Sorted by Marks (highest first):
Name Marks Grade City
3 Meena 95 A Chennai
1 Priya 92 A Mumbai
...Part 6 — Grouping and Aggregation
GroupBy is one of the most used operations in data analysis — it answers questions like “what is the average marks by city?” or “how many students per grade?”
python
# Program to demonstrate groupby and aggregation in Pandas
import pandas as pd
data = {
"Name" : ["Arjun","Priya","Kiran","Meena","Rohan","Sneha","Dev","Anita"],
"Marks" : [85, 92, 78, 95, 70, 88, 63, 91],
"Grade" : ["B","A","C","A","D","B","D","A"],
"City" : ["Delhi","Mumbai","Delhi","Chennai","Mumbai","Delhi","Chennai","Mumbai"]
}
df = pd.DataFrame(data)
# Average marks by Grade
print("Average marks by Grade:")
print(df.groupby("Grade")["Marks"].mean())
# Count of students by City
print("\nNumber of students per City:")
print(df.groupby("City")["Name"].count())
# Multiple aggregations at once
print("\nMarks summary by City:")
print(df.groupby("City")["Marks"].agg(["mean", "min", "max"]))Expected Output:
Average marks by Grade:
Grade
A 92.666667
B 86.500000
C 78.000000
D 66.500000
Name: Marks, dtype: float64
Number of students per City:
City
Chennai 2
Delhi 3
Mumbai 3
Name: Name, dtype: int64
Marks summary by City:
mean min max
City
Chennai 79.000000 63 95
Delhi 83.666667 78 88
Mumbai 84.333333 70 92Part 7 — Adding and Dropping Columns
python
# Program to add new columns and drop unwanted columns
import pandas as pd
data = {
"Name" : ["Arjun", "Priya", "Kiran", "Meena"],
"Marks" : [85, 92, 78, 95],
"Max_Marks": [100, 100, 100, 100]
}
df = pd.DataFrame(data)
# Add a new column: Percentage
df["Percentage"] = (df["Marks"] / df["Max_Marks"]) * 100
# Add a new column based on condition: Pass/Fail
df["Result"] = df["Marks"].apply(lambda x: "Pass" if x >= 33 else "Fail")
print("DataFrame with new columns:")
print(df)
# Drop the Max_Marks column (no longer needed)
df.drop(columns=["Max_Marks"], inplace=True)

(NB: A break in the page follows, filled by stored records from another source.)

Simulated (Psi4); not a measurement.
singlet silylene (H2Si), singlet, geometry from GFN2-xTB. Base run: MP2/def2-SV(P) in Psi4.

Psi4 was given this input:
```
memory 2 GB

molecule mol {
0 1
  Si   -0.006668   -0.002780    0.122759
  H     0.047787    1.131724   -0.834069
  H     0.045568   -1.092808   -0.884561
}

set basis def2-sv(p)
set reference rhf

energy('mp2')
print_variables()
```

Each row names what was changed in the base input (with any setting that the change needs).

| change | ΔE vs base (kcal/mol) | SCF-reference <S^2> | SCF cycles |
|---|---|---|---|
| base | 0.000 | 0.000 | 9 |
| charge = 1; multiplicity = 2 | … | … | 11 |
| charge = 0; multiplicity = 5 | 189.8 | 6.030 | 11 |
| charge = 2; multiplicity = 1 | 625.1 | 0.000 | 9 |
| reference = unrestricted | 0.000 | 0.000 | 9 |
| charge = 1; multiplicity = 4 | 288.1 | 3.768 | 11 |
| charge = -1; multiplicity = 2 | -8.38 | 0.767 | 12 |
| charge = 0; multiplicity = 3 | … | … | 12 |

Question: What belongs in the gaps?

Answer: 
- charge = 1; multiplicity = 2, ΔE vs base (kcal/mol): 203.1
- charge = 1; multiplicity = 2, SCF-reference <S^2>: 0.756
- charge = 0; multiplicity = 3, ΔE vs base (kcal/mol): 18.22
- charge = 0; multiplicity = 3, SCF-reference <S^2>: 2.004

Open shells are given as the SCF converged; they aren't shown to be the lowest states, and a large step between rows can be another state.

print("\nAfter dropping Max_Marks:")
print(df)Expected Output:
DataFrame with new columns:
Name Marks Max_Marks Percentage Result
0 Arjun 85 100 85.0 Pass
1 Priya 92 100 92.0 Pass
2 Kiran 78 100 78.0 Pass
3 Meena 95 100 95.0 Pass
After dropping Max_Marks:
Name Marks Percentage Result
0 Arjun 85 85.0 Pass
1 Priya 92 92.0 Pass
2 Kiran 78 78.0 Pass
3 Meena 95 95.0 Passlambda in one line: lambda x: "Pass" if x >= 33 else "Fail" is a small anonymous function that runs on each value in the Marks column. apply() passes each value through it and returns the result. It is the clean way to add a calculated category column.
NumPy vs Pandas — Knowing Which to Use
Students often get confused about when to use NumPy and when to use Pandas. Here is the rule:
| Use Case | NumPy | Pandas |
|---|---|---|
| Pure number crunching (arrays, matrices) | ✅ | Not needed |
| Tabular data (rows + columns, mixed types) | ❌ | ✅ |
| Statistical analysis on a single column | ✅ | ✅ |
| Reading CSV files | ❌ | ✅ |
| Filtering rows by condition | Possible but verbose | ✅ |
| Input to Scikit-learn | ✅ (arrays) | ✅ (DataFrames) |
| Matrix operations | ✅ | ❌ |
In practice, they work together: Pandas loads and cleans the data, NumPy does the maths underneath, Scikit-learn trains the model.
Quick Revision Box
| Function | What It Does |
|---|---|
pd.DataFrame(data) | Creates a DataFrame from a dictionary or list |
pd.read_csv("file.csv") | Reads a CSV file into a DataFrame |
df.to_csv("file.csv", index=False) | Saves DataFrame to CSV without extra index column |
df.shape | Returns (rows, columns) |
df.head(n) | First n rows |
df.tail(n) | Last n rows |
df.info() | Column types and null counts |
df.describe() | Statistical summary of numeric columns |
df.isnull().sum() | Count of missing values per column |
df.fillna(value, inplace=True) | Fill missing values with given value |
df.dropna(inplace=True) | Remove rows with any missing value |
df[df["col"] > value] | Filter rows by condition |
df.sort_values("col") | Sort by column (ascending by default) |
df.groupby("col").mean() | Group rows and compute mean per group |
df["new"] = ... | Add a new column |
df.drop(columns=["col"]) | Remove a column |
df["col"].apply(func) | Apply a function to every value in a column |
Practice Questions
Q1 (2 marks): Write a Python program to create a Pandas DataFrame of 3 students with columns Name, Marks, and Grade. Display the first 2 rows and count the missing values.
Model Answer:
python
import pandas as pd
data = {
"Name" : ["Arjun", "Priya", "Kiran"],
"Marks": [85, 92, 78],
"Grade": ["B", "A", "C"]
}
df = pd.DataFrame(data)
print(df.head(2))
print("Missing values:", df.isnull().sum())Q2 (MCQ): Which Pandas method removes rows that contain missing values?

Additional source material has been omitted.